The following functional Scala code generates a map that assigns a representative to each node of a graph. Each representative identifies one strongly connected component. The code is based on Tarjan's algorithm for strongly connected components.
In order to understand the algorithm it might suffice to understand the fold and the contract of the dfs
function.
def scc[T](graph:Map[T,Set[T]]): Map[T,T] = {
//`dfs` finds all strongly connected components below `node`
//`path` holds the the depth for all nodes above the current one
//'sccs' holds the representatives found so far; the accumulator
def dfs(node: T, path: Map[T,Int], sccs: Map[T,T]): Map[T,T] = {
//returns the earliest encountered node of both arguments
//for the case both aren't on the path, `old` is returned
def shallowerNode(old: T,candidate: T): T =
(path.get(old),path.get(candidate)) match {
case (_,None) => old
case (None,_) => candidate
case (Some(dOld),Some(dCand)) => if(dCand < dOld) candidate else old
}
//handle the child nodes
val children: Set[T] = graph(node)
//the initially known shallowest back-link is `node` itself
val (newState,shallowestBackNode) = children.foldLeft((sccs,node)){
case ((foldedSCCs,shallowest),child) =>
if(path.contains(child))
(foldedSCCs, shallowerNode(shallowest,child))
else {
val sccWithChildData = dfs(child,path + (node -> path.size),foldedSCCs)

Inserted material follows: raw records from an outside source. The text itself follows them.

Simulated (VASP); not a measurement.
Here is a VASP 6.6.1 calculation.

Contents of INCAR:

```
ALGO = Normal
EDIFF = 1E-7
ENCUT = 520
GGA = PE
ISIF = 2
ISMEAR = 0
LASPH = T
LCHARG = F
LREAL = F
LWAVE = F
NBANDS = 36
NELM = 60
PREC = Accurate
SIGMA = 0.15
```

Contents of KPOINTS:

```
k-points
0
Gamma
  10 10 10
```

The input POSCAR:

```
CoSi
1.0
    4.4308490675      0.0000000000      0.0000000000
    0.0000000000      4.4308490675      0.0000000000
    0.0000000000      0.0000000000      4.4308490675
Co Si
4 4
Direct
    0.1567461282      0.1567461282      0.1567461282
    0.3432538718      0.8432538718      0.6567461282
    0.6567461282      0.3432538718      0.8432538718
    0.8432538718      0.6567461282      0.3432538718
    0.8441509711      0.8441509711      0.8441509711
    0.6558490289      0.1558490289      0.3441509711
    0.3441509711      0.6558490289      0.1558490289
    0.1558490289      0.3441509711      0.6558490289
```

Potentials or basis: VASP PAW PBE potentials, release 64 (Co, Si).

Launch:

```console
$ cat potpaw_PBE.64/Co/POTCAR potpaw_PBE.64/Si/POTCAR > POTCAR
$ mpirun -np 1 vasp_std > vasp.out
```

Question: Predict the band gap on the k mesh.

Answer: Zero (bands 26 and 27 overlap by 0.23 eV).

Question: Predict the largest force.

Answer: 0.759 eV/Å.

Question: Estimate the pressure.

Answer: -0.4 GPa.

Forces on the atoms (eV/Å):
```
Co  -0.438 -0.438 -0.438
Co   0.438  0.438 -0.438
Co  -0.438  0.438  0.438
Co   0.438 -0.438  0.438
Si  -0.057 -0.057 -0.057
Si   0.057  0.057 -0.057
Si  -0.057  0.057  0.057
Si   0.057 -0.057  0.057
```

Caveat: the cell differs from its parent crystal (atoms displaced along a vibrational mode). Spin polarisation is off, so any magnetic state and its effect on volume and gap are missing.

val shallowestForChild = sccWithChildData(child)
(sccWithChildData, shallowerNode(shallowest, shallowestForChild))
}
}
newState + (node -> shallowestBackNode)
}
//run the above function, so every node gets visited
graph.keys.foldLeft(Map[T,T]()){ case (sccs,nextNode) =>
if(sccs.contains(nextNode))
sccs
else
dfs(nextNode,Map(),sccs)
}
}
I've tested the code only on the example graph found on the Wikipedia page.
Difference to imperative version
In contrast to the original implementation, my version avoids explicitly unwinding the stack and simply uses a proper (non tail-) recursive function. The stack is represented by a persistent map called path
instead. In my first version I used a List
as stack; but this was less efficient since it had to be searched for containing elements.
Efficiency
The code is rather efficient. For each edge, you have to update and/or access the immutable map path
, which costs O(log|N|)
, for a total of O(|E| log|N|)
. This is in contrast to O(|E|)
achieved by the imperative version.
Linear Time implementation
The paper in Chris Okasaki's answer gives a linear time solution in Haskell for finding strongly connected components. Their implementation is based on Kosaraju's Algorithm for finding SCCs, which basically requires two depth-first traversals. The paper's main contribution appears to be a lazy, linear time DFS implementation in Haskell.
What they require to achieve a linear time solution is having a set with O(1)
singleton add and membership test. This is basically the same problem that makes the solution given in this answer have a higher complexity than the imperative solution. They solve it with state-threads in Haskell, which can also be done in Scala (see Scalaz). So if one is willing to make the code rather complicated, it is possible to implement Tarjan's SCC algorithm to a functional O(|E|)
version.